When is the Best Time to Stain Your Deck? One TIME® Wood Stain

When is the Best Time to Stain Your Deck?

It is very important to take care of your deck, helping it withstand the harshness of the elements, the obstacles which Mother Nature puts in its way. The wind and rain, snow and sun can all damage your deck, making it look worn and old. Staining it is a great way to renew your deck’s appearance, helping it remain in top condition in the long run.  

When to Stain your Deck

The weather and time, these are the two elements that you have to have working for you together in order to effectively stain your deck. The amount of time it will take up depends on how big the deck is. You will want to set aside a minimum of two days, including drying time. If your deck needs to be power washed, or if the boards on the deck need replacing, you may want to set aside another extra couple of days. Be sure to have all of your supplies ready well ahead of time. In this way you will save time in the bigger picture. It’s better to be prepared in advance rather than realizing at the last minute that you need to rush to a store to purchase essential supplies.

The Weather

A lot of people don’t know this, but summer and early spring are not the ideal times for the application of stain to your deck. Many people do stain their decks in these seasons, not realizing that it’s amongst the worst times possible. The reason for this is that humidity is absorbed by the wood in these seasons, whereas it is best receptive to new stain treatments when it is dry. If you stain your deck too soon, in the spring season, it may result in cracking and peeling, the wood pores saturating, making it extremely difficult for them to take in the treatment. The summer month is problematic for another reason; in summer, the temperature, being high, may result in the stain evaporating far too quickly, preventing the coating from effectively penetrating the wood; the stain will dry before it has a chance to be absorbed into the wood.

You want to apply the stain when the wood surface and air are in the temperature range of 50° – 90°F. You also want to avoid the direct application of sunlight. Lastly, do not apply a stain if there is a forecast of rain in the following one to two days, or all your hard work could end up being washed away. You want to pick a day that’s warm without being too hot, when humidity is low, without there being any rain on the way, and you will have picked the perfect day to stain your deck. You are likely to find such days in either late spring or early to mid-autumn.

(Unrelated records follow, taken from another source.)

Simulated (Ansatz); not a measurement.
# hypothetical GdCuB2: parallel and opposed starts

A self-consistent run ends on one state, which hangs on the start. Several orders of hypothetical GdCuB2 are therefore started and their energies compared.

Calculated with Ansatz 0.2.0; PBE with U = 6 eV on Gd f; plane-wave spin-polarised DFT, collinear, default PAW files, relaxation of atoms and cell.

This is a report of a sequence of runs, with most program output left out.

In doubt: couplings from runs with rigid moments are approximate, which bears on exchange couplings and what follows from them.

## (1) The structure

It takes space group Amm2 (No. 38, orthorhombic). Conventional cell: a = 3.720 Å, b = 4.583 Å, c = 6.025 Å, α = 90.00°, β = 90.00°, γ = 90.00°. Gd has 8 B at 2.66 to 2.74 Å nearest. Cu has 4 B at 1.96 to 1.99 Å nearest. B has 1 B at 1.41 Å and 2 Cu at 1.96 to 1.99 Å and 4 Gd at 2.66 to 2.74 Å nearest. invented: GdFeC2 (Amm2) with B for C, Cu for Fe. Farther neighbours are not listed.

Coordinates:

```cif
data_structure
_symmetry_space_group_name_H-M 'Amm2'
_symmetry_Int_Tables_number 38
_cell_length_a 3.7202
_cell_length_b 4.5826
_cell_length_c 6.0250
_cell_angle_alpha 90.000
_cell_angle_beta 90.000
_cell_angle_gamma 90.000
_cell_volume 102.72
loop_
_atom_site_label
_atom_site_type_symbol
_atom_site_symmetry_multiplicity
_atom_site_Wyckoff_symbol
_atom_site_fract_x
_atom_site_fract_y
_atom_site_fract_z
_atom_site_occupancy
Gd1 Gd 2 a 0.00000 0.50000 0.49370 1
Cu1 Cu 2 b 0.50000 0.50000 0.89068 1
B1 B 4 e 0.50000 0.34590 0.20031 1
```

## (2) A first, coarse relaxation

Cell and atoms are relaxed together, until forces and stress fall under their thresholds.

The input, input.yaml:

How to Test the Wood to See if it Needs Staining Yet

The easiest way of testing your wood to see if it needs to be stained is by sprinkling some water on your deck. If the water is absorbed immediately, it means that the wood is ready for staining. If, however, the water instead beads up, standing on the deck, it means that the deck doesn’t need to be stained as yet. Unless your just trying to improve the overall appearance .

How to Stain Your Deck with One TIME® Stain.

First, check for rotting, cracked or loose boards, replacing them where you need to. Mildew, mold, algae, dirt and oil can make your deck dirty. Therefore, next you need to clean your deck before you can stain it, using the deck cleaner of your choice.

First, thoroughly wet your deck using a hose. Once it is uniformly wet, dilute your deck cleaner, scrubbing it into the grains of your deck. Let it sit for about 10 to 20 minutes. After this, wash it again with the hose.

Next, you have to decide what kind of stain you want to use. There are oil-based ones and water-based ones available on the market. Oil-based stains take a longer time to dry and need more recoating more frequently. Some water-based stains last longer, dry faster, are washable with water and have less pronounced odors. Stains are designed to resist mildew, repel water and prevent damage resulting from UV rays.

Make sure that you use a high-quality brush when applying the stain to your deck. Do not apply when the sun shines brightly. Stir the can in scooping motions to ensure getting a clean and consistent color on your coats. Use a paintbrush for smaller, difficult to reach areas.